Chapter 17 OLE Documents and Embedding Containers

There are things, and there are places to put things.

Tony Williams, Microsoft OLE Architect

In our kitchen, my wife and I have about 150 resealable plastic storage units in all shapes and sizes, from tiny ones that hold barely a quarter cup to ones that should hold enough salad to feed a cast of thousands. (OK, so I'm exaggerating slightly.) Some are square, some are round, some have such unusual shapes that they can't be stacked in our freezer. Some are clear, some are bold seventies colors (such as avocado), and some are recycled yogurt containers that say, "Sell by June 1, 1962." (OK, so I'm exaggerating again.) Some we obtained as gifts from Mom, some we bought ourselves, and at least one I found at a campground in the Cascade Mountains. (No, I'm not exaggerating.)

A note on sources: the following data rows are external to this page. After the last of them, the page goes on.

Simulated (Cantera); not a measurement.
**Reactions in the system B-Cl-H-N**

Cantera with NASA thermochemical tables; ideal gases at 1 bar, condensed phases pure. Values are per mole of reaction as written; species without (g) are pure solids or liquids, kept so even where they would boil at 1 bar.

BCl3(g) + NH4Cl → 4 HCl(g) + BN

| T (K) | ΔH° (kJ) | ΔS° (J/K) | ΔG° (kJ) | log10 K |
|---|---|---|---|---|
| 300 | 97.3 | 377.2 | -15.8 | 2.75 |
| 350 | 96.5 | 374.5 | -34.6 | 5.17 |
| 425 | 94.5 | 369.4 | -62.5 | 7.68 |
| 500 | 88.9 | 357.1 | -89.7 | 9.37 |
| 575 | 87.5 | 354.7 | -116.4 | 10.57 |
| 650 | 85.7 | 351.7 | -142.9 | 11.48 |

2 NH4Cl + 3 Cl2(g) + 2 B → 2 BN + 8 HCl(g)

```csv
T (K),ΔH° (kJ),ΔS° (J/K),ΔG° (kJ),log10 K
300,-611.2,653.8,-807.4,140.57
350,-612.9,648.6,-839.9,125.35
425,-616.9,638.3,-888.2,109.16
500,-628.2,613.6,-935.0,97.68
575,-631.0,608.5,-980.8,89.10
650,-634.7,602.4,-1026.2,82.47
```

Besides the ubiquitous plastic, there are boxes, bins, pots, jugs, jars, cans, bags, baskets, bottles, and small paper packets containing powders with ingredient lists long enough to choke a toastmaster. What lives inside these various storage units is just as diverse. Some contain dry goods such as assortments of beans, lentils, split peas, stone-ground whole wheat flour, rye flour, brown rice, couscous, millet, Wheat Chex, and spinach grown according to the California Organic Foods Act of 1990. Others, in the refrigerator, hold at least five different kinds of soups, last week's radishes, tomorrow's lunch, and usually some sort of edible yet unidentifiable leftover.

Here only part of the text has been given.